# Average absolute deviation

Last updated

The average absolute deviation (AAD) of a data set is the average of the absolute deviations from a central point. It is a summary statistic of statistical dispersion or variability. In the general form, the central point can be a mean, median, mode, or the result of any other measure of central tendency or any reference value related to the given data set. AAD includes the mean absolute deviation and the median absolute deviation (both abbreviated as MAD).

## Measures of dispersion

Several measures of statistical dispersion are defined in terms of the absolute deviation. The term "average absolute deviation" does not uniquely identify a measure of statistical dispersion, as there are several measures that can be used to measure absolute deviations, and there are several measures of central tendency that can be used as well. Thus, to uniquely identify the absolute deviation it is necessary to specify both the measure of deviation and the measure of central tendency. Unfortunately, the statistical literature has not yet adopted a standard notation, as both the mean absolute deviation around the mean and the median absolute deviation around the median have been denoted by their initials "MAD" in the literature, which may lead to confusion, since in general, they may have values considerably different from each other.

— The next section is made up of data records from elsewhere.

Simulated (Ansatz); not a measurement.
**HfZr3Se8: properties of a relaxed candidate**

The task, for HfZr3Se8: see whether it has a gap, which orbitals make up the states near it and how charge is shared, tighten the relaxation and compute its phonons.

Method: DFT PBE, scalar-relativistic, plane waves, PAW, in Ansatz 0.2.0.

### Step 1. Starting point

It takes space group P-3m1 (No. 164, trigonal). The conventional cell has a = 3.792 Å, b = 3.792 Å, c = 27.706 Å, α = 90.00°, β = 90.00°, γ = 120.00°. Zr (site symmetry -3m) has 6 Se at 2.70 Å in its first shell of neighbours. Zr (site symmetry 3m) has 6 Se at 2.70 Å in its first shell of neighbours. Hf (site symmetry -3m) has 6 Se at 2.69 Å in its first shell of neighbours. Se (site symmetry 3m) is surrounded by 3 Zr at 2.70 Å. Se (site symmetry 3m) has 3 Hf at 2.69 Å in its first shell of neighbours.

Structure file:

## Mean absolute deviation around a central point

The mean absolute deviation of a set {x1, x2, ..., xn} is

${\displaystyle {\frac {1}{n}}\sum _{i=1}^{n}|x_{i}-m(X)|.}$

The choice of measure of central tendency, ${\displaystyle m(X)}$, has a marked effect on the value of the mean deviation. For example, for the data set {2, 2, 3, 4, 14}:

Measure of central tendency ${\displaystyle m(X)}$Mean absolute deviation
Arithmetic Mean = 5${\displaystyle {\frac {|2-5|+|2-5|+|3-5|+|4-5|+|14-5|}{5}}=3.6}$
Median = 3${\displaystyle {\frac {|2-3|+|2-3|+|3-3|+|4-3|+|14-3|}{5}}=2.8}$
Mode = 2${\displaystyle {\frac {|2-2|+|2-2|+|3-2|+|4-2|+|14-2|}{5}}=3.0}$

The mean absolute deviation from the median is less than or equal to the mean absolute deviation from the mean. In fact, the mean absolute deviation from the median is always less than or equal to the mean absolute deviation from any other fixed number.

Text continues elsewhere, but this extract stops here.